Corrected: An earlier version of this story incorrectly identified the school district in Chicago as one of two school systems participating in the NAEP urban district analysis to show reading gains for 8th graders over the past two years that were statistically significant. The story should have identified the Los Angeles district instead.
Includes updates and/or revisions.
Eighth graders in large cities posted small gains in reading over the past two years, though urban 4th graders failed to show any improvement deemed statistically significant, according to national test data released today.

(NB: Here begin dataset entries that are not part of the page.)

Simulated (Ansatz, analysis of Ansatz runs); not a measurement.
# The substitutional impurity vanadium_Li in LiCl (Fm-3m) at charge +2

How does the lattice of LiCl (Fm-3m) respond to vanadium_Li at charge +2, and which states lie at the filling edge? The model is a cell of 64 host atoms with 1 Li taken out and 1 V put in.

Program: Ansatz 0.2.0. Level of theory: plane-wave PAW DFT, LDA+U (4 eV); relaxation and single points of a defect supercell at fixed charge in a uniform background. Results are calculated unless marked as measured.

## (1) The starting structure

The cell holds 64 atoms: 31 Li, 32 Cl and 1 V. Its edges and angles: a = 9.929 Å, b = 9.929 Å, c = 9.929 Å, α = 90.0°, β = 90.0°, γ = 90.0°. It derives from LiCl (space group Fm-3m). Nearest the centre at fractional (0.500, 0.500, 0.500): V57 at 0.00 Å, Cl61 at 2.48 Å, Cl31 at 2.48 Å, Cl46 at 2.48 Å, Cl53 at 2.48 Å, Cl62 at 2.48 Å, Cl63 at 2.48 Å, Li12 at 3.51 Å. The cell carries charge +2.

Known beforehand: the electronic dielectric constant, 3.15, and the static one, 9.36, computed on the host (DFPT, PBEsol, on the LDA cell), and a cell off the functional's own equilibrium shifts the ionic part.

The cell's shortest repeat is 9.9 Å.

And while the 8th grade gains slightly outpaced the growth seen for the nation as a whole since 2007, both urban 4th and 8th graders still trail the country’s average student performance by considerable margins, based on the 2009 reading results for urban districts on the National Assessment of Educational Progress.
The analysis also includes specific results for a batch of districts that volunteered to participate. Only two of the 11 urban school systems that have taken part in that effort since 2007—Atlanta and Los Angeles—showed reading gains for 8th graders over the past two years that were statistically meaningful. If charter schools are removed from the comparison, however, the District of Columbia school system also would have statistically meaningful gains in 8th grade reading.
Meanwhile, four of the 11 districts saw 4th grade increases that were statistically significant: Boston, the District of Columbia, Houston, and New York City.
At a press conference in Atlanta to roll out the new NAEP results, Michael Casserly, the executive director of the Washington-based Council of the Great City Schools, said the results for urban 8th graders were “encouraging” but drew special attention to what he sees as particularly impressive gains over the long haul in 4th grade reading, which have moved up more rapidly than the national average.
Since 2002, the average scores of urban 4th graders have risen by 8 points, compared with a 3-point gain for students nationwide.
“We now are just 10 scale score points away from the national average,” he said. “We are not only improving, we are catching up.”
Daria L. Hall, the director of K-12 policy at the Education Trust, a Washington-based research and advocacy group, said there’s no question that the gains are “good news,” but she lamented that “we have districts like Detroit and Cleveland and Milwaukee and Los Angeles where 60 percent or more of students are ‘below basic’ in 4th grade literacy. That’s a tragedy for those communities, but it also has to be a wake-up call.”
The new findings come from the Trial Urban District Assessment, a specially collected set of test results from NAEP, known as “the nation’s report card.” The trial assessment provides a detailed look at the performance of students in cities with populations of 250,000 or more, as well as a separate look at representative samples of 4th and 8th graders in 18 urban districts that took part in 2009. Eleven of those districts participated in earlier assessment years and so have comparative data.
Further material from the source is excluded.